For instance, the air entering G2's 20,000 SF greenhouse passes through a fine screen designed to exclude pests as small as western flower thrips. This design feature minimizes the impact of seasonal insect pests within the greenhouses. However if you have ever worked within an insect-screened greenhouse, even screens are not perfect.
Furthermore, we frequently bring in plants from the outside (either by purchase or selections from our breeding programs). No matter how thoroughly we sanitize these specimens, we invariably bring in small populations of pests, either on the plant material or in the media. Yes, we re-pot. Yes, we attempt to sanitize cuttings. No, this is not a perfect solution, either.
We do not attempt to maintain a sterile facility, only a reasonably clean one. And again, since we are working from a clean slate, visitors to G2's research greenhouses are invariably impressed with the levels of cleanliness.
G2's greenhouses are also heated through the floor. Warm floors generally mean dry floors, and dry floors tend to stay cleaner, longer.

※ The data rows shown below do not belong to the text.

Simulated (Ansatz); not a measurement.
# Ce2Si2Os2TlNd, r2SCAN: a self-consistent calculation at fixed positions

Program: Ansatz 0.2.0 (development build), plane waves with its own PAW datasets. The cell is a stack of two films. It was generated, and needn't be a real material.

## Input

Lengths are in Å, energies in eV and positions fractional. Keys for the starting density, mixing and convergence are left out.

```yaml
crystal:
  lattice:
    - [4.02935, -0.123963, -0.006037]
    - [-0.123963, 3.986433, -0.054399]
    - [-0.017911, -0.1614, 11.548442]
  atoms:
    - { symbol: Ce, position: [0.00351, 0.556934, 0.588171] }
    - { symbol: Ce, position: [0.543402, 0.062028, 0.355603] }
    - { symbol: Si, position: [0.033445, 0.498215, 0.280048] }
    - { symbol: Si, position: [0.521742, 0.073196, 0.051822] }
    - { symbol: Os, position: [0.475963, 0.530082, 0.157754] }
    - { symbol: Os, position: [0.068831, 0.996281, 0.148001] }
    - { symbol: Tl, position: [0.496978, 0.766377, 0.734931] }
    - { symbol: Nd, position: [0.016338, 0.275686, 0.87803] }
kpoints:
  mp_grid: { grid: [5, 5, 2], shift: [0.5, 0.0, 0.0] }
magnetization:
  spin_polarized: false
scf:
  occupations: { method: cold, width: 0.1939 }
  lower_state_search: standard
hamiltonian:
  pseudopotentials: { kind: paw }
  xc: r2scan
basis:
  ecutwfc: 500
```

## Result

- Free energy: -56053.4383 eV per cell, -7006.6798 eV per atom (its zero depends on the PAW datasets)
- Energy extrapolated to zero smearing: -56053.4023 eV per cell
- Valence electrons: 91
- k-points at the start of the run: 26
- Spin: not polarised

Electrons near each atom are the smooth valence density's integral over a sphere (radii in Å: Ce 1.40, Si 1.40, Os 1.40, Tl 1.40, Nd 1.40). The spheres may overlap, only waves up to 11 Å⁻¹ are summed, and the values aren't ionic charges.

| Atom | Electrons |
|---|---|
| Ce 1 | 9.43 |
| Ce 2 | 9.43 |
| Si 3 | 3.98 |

Our greenhouse water (a topic on which there will be multiple posts) is sanitized by the addition of small amounts of a chlorine-containing acid (hypochlorous acid --- brand name H2Oxide). Think of H2Oxide as a type of chlorine bleach, in a low-level formulation which is not phytotoxic to plants. In our experience, it works effectively. We still occasionally have minor algae and biofilm accumulations, but these are controllable. Is H2Oxide an organic-certified treatment? No. We choose to use it because we concluded that it is the solution with the least environmental impact and the best performance. If we can minimize the growth of biofilms and algae on the floors, and in the cooling systems, we can minimize the need to use more aggressive insecticides for pests like shore flies and fungus gnats.
Sustainable is not simple in a research greenhouse. We are proud of our efforts. We will continue to get better. We will continue to share our efforts with you.